If the image involve figures, which more often then not it does, I’ll take reference shots and just sketch. I’ll sketch the same figure multiple times to get them to my liking.

After sketching the figures, in lieu of simply transferring them with tracing paper, I’ll re-draw the entire image. After sketching them numerous times I have a better understanding of the image and it usually comes out far better than if I were to simply transfer it.


September 9, 2010

This summer I was invited to participate in this fun event.  Artists from all over the world send in prints of their work for a one night show, and all of the work is then compiled into an art book. (which will soon be available for sale!)

For those who are interested my (signed!) print is still up for sale. You can click the image below to be taken to the Drawgasmic website.

Alyss Heart

September 8, 2010

I love reading books. I have a giant mental list of books I want to read, and the ‘Looking Glass Wars’ trilogy  by Frank Beddor has been on that list for a while. So this summer I finally got around to borrowing the first two books, ‘The Looking Glass Wars’ and ‘Seeing Redd’, from the library and I immediately wanted to do some related artwork.

Preliminary Alyss Sketch

While reading I always imagined Alyss wearing sort of Steampunk inspired clothing.  I think it  fits the Wonderland atmosphere in the books, which is at times Victorian and futuristic. (Steampunk is a fashion style inspired by Victorian era garments but with a modern sci-fi edge)  And since the ‘Alyss’ in the books is based on Alice Liddell I decided to draw her using reference of the actual Alice Liddell.

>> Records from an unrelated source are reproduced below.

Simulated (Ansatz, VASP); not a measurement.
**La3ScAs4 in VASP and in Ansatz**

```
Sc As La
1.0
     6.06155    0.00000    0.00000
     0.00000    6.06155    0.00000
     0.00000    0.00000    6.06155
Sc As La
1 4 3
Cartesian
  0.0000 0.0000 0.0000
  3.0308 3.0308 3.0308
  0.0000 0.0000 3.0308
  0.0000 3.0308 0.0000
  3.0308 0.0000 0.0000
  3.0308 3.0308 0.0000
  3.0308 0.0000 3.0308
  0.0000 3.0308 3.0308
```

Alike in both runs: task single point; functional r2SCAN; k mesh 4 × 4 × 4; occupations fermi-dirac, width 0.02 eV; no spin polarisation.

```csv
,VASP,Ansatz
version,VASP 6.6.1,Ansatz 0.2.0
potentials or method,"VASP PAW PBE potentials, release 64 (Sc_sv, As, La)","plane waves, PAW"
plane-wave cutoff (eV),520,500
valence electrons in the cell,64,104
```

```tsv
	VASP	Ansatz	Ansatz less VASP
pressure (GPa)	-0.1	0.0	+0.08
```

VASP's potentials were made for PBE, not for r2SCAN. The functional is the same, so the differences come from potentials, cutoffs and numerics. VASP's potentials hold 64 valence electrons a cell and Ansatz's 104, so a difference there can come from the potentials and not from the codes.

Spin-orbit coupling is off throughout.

Right now I’m playing around with this one in Painter, and I have a few more planned so I’m sure this won’t be the last time The Looking Glass Wars shows up on here.

Wendy in Neverland

August 31, 2010

I started this piece a little while back, and just recently rediscovered and finished it.

Peter Pan, to this day, is still the saddest book I’ve ever read.  I think Peter is probably the fictional character I can identify with the most, so it makes the book more difficult to read, especially toward the end.  I still don’t understand why Wendy choose to leave Neverland, but then again I’ve never been a Wendy.

Ballpoint pen on cold press watercolor paper

It’s that time again…

August 30, 2010

…time to bust out my amazing magenta curtains.

Tomorrow I’ll be kicking off the first day back to campus, moving into my brand new studio space, getting my id, parking permit and all that other fun stuff.  To get back into the school spirit I’m sharing a video I took at the end of last semester right before clearing out my old studio space.

By the way, I’m still tweaking a few things on this blog, but for the most part it’s up and running!